This revenge impulse has not entirely disappeared (witness the finale of Quentin Tarantino’s 2011 film, Inglourious Basterds, where Hitler dies in hail of bullets from Jewish assassins).
Hitler the talk-show host
These days, however, we’re more likely to allow Hitler to live. In the last two decades, novels such as Steve Erickson’s Tours of the Black Clock (1989), films such as Armin Mueller-Stahl’s Conversation with the Beast (1996), and comic books, such as Walter Moers’s Adolf – die Nazi-Sau (1998) have portrayed Hitler living into the present and evading justice. Why?
Take a look at the best recent example, Timur Vermes’s 2012 bestselling novel Look Who’s Back, which features Hitler coming back to life in present-day Berlin and becoming a successful television talk-show host. It’s clear that we partly imagine Hitler’s survival in order to hold a mirror up to our own contemporary world. By showing how Hitler struggles to makes sense of today’s social, cultural and technological realities and by showing how our own world responds to his rants about them (spoiler alert: we cheer him on) Vermes’s novel gets us to think more self-critically about the present. It allows us to regard Hitler’s survival as a metaphor for the persistence of evil in our midst.
But other fictional fantasies have challenged our willingness to accept this disturbing truth. Western culture continues to produce narratives in which Hitler is eliminated from history entirely and the 20th century is spared its tragic fate. In his novel Making History (1996), Stephen Fry prevents Hitler’s birth in 1889. Or in Elleander Morning (1984) Jerry Yulsman has him being murdered while still an obscure Viennese artist in 1913. Other narratives imagine Hitler dying in a car accident in 1930, while still others have him assassinated in Operation Valkyrie on July 20, 1944.
Emblematic of the enduring interest in this premise is the newly released German film, Elser, which portrays its eponymous title character (the journeyman artisan, Georg Elser) failing by all of 15 minutes to kill Hitler with a bomb planted next to his speaker’s podium at the Munich Bürgerbräukeller on November 8, 1939 (the Führer left early to travel back to Berlin).
Counterfactual
So would history have turned out better if Hitler had somehow been eliminated from history? One might think the answer an unambiguous yes – he is the 20th century’s most notorious villain, after all – but timing and differences of national perspective complicate things. The earlier he’s done away with, the better the odds that Europe avoids disaster. By the summer of 1944 it was too late to avert most of the war’s destruction; earlier opportunities would have been far better.

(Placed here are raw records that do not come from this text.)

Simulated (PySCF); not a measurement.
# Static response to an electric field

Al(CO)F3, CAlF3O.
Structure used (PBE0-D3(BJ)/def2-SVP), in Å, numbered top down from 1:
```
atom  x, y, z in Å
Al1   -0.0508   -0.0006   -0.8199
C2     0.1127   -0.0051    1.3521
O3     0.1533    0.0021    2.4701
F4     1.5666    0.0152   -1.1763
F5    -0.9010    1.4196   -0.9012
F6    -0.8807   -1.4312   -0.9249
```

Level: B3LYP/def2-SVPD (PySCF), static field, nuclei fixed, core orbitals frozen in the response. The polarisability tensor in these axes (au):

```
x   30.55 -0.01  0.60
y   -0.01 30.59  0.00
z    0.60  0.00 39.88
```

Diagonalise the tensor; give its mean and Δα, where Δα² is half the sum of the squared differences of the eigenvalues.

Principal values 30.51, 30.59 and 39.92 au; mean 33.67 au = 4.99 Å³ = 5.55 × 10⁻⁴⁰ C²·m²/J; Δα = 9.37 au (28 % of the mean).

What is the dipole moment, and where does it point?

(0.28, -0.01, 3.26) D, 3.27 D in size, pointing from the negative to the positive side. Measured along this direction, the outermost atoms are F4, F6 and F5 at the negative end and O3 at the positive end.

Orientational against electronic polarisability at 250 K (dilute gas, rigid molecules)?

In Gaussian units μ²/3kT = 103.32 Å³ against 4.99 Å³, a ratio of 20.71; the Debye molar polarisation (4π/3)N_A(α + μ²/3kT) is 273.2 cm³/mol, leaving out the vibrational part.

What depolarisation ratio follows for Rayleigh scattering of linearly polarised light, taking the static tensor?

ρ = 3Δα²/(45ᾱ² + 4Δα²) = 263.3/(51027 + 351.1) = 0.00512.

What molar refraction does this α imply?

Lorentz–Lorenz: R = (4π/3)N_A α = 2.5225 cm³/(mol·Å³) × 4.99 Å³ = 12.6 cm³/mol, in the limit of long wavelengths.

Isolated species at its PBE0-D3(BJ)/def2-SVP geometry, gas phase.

National perspectives also matter. Anglo-American narratives tend to be sceptical that removing Hitler would have really improved history’s course, as even without the dictator, structural constants – say, inter-war German nationalism – might have produced comparable (or even more dangerous) right-wing demagogues. German accounts, by contrast, tend to optimistically imagine Hitler’s absence allowing the German people to steer their nation away from the brink and improve history’s path.
Not surprisingly, these competing visions of a world without Hitler respectively serve accusatory and self-exculpatory functions and reflect competing memories of the Nazi past among the former enemies of World War II. Indeed, they confirm that counter-factual narratives always tell us more about the present than the past.
In the end, it is the present that probably best explains why we keep treating Hitler like a zombie, as a figure who – though dead in reality – we bring back to life in our imagination. We need him as a moral yardstick to measure ourselves against and see how, if at all, we are learning the lessons of history and applying them to our own imperfect world.